Cocktail copper count
The Moscow mule is a classic American cocktail made with vodka, ginger beer, and lime juice and traditionally served in a copper mug. Though some say the copper’s taste or thermal conductivity enhances the experience, most sources agree that the mugs are mostly a marketing shtick cooked up in the 1940s by the distiller Smirnoff to goose vodka sales.
It does look cool. But the World Health Organization sets a maximum safe ingestion limit for copper at 10 mg per day, and chemistry professors Caroline R. Pharr and John G. Rowley of Montana’s Carroll College wondered how much copper the drink’s acidic ingredients leach from the metal mugs.
So Pharr and Rowley dug into the question with a group of undergraduate students, who placed standardized Moscow mules in pure-copper mugs and measured the change in copper concentration over time using ultraviolet-visible and atomic absorption spectroscopy.
They found that it took 27 min for the copper to reach 1.3 ppm, the US Environmental Protection Agency’s threshold for copper in drinking water. A cocktail that sat for several days turned turquoise and reached 1,000 ppm. The students also observed etching on the copper surface using scanning electron microscopy and investigated a mechanism for the reaction (J. Environ. Health 2022, 84, 8).

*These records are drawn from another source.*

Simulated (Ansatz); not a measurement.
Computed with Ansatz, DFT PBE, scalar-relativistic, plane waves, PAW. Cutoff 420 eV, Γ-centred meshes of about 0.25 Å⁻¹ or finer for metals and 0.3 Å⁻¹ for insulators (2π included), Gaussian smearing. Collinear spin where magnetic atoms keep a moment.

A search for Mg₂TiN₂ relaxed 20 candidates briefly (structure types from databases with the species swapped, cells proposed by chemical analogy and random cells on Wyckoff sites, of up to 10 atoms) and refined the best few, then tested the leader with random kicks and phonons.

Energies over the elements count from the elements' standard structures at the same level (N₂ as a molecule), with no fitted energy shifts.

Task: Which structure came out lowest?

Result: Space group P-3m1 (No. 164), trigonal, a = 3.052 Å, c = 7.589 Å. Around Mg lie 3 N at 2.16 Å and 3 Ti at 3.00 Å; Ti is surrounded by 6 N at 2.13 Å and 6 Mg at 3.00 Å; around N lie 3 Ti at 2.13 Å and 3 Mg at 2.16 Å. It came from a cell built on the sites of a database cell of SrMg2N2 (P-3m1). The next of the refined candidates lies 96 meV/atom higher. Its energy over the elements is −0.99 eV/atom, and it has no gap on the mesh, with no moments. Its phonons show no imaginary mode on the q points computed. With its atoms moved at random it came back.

The researchers point out that although they observed significant leaching, it would take 30 Moscow mules at 1.3 ppm to pass the World Health Organization’s safe daily intake limit. Someone drinking 30 cocktails a day probably has more pressing health concerns than excess copper.
Dutch Courage, a gin bar in Baltimore known for craft cocktails in interesting glassware, doesn’t use copper mugs of any kind for its Moscow mules, not because of copper leaching but because they do nothing for the flavor. “They are a gimmick and nuisance. Guests steal them all the time and they are like $15 per mug,” owner Brendan Dorr tells Newscripts.
Rowley says that over the course of the project, his students prepared more than 100 Moscow mules, which, sadly, were disposed of like any other chemical experimental waste. But the mixology experience wasn’t wasted. “I suspect that outside of lab, our seniors were also preparing Moscow mules,” Rowley says. “In fact, the year many of our coauthors graduated, the cocktail served at our senior dinner celebration was a Moscow mule.”
Biobased banana barrier
A steel liner can keep the copper out of cocktails, but that’d be impractical for preserving produce. Researchers at the Swiss Federal Laboratories for Materials Science and Technology (Empa) are developing a cellulose coating for bananas and cucumbers to replace the plastic wrap and petroleum wax commonly used today. The coatings keep water in and oxygen out, prolonging shelf life and reducing food waste.
The Empa team makes the coating from carrot pulp left over from juice making. The researchers dry, bleach, and finely grind the cellulosic material, then suspend it in water and spray it on the produce.
Empa is testing the edible cellulose coating with the international grocery chain Lidl. In early results, the coating extended the shelf life of bananas by a full week. If all goes well, Lidl hopes to roll out the tech in all its 150 Swiss stores.
Gustav Nyström, who leads the cellulose and wood materials laboratory at Empa, says that biobased materials may not be able to beat conventional options, like plastic and wax, at keeping water vapor in and oxygen out. “On the other hand, there are other well-known environmental concerns with these materials and this extremely high performance is not always needed,” he tells Newscripts in an email. “Our hypothesis is that with our materials we will have a good enough performance for some of these fruits and vegetables that we are considering while at the same time being renewable, biodegradable, and safe.”